- This seminar was put on by the Australian-German Climate Energy College at Melbourne University.
So what will it take to achieve 1.5C? Is it possible?
- From the seminar advertising:
"With the Paris Agreement, the world decided to pursue best efforts to limit warming to below 1.5C, partly because climate impacts around 2C are considered too risky and too high by many. This seminar will put a spotlight on the mitigation side, i.e. how much and how quickly would emissions need to be reduced to still have a chance of keeping or returning warming to below 1.5C relative to pre-industrial levels.
"How does a roadmap towards a 1.5C future differ from one for 2C? How big is the task of negative emission technologies, such as biomass and CCS.
"In this seminar Joeri Rogelj will present the latest scientific literature on 1.5C emission scenarios, abatement costs, mitigation technologies, and carbon budgets.
"After Joeri Rogelj's presentation, Erwin Jackson, Deputy Director of the Climate Institute, will provide a debate contribution in regard to the Paris decision on 1.5C and Australian and international climate policy.
- Melbourne author of 'Climate Code Red' and activist David Spratt (see Climate Code Red blog) made this summary, emailed to me, based upon Rogelj's May 2015 paper - Energy system transformations for limiting end-of-century warming to below 1.5 °C (abstract), his seminar talk, plus questions and conversation at the end.
- * The 1.5C scenario is a 50% scenario, that is 50% of not exceeding 1.5C and 50% of exceeding it.
* This scenario has a rough 33% chance of exceeding 2C and ~10% chance of exceeding 3C.
* ALL 1.5C scenarios involve "overshoot" of target and then cooling back to target by 2100 using drawdown.
* The overshoot is up to 1.7C (see diagram, left, vertical blue dashed line)
- * The carbon budget for 1.5C scenario is 200–415 GtCO2 from 2011 to 2100.
* Given we are doing around 40 GtCO2 per year at the moment, the budget from 2016 is ~0-200 GtCO2
* In other words, as of now there is no carbon budget left for 1.5C for even a 50% chance of exceeding the target by 2100
- * In other words, from now on for 1.5C we have to draw down every ton of carbon we emit.
* The 1.5C scenario with overshoot requires net zero emission by 2045-2060. If emissions follow on or near the Paris path to 2030, the 1.5C scenario is not feasible.
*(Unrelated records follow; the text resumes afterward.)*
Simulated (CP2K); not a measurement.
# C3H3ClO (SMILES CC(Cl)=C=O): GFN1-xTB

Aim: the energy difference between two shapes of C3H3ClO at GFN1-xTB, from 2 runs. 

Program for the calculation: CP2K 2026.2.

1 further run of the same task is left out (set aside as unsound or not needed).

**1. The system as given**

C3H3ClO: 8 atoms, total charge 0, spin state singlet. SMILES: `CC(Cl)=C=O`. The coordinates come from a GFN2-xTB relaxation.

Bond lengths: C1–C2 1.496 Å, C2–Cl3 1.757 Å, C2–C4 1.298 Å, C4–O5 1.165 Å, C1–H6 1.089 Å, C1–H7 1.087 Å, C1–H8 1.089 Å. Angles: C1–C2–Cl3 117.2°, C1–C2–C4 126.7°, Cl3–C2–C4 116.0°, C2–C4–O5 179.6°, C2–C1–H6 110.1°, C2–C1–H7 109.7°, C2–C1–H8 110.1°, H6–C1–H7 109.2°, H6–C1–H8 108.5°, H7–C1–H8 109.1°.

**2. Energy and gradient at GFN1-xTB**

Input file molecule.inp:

- * The 1.5C with overshoot requires large drawdown mainly using BECCS. By ~2050 this is 15GtCO2e or approx 4GtC. BECCS yields around 1tC/per year/hectare, so this implies biomass from around 4 billion hectares of land. By way of comparison, the total land applied to cropping globally is presently around 3 billion hectare. This is a huge issue, let alone whether sequestration is safe and economic.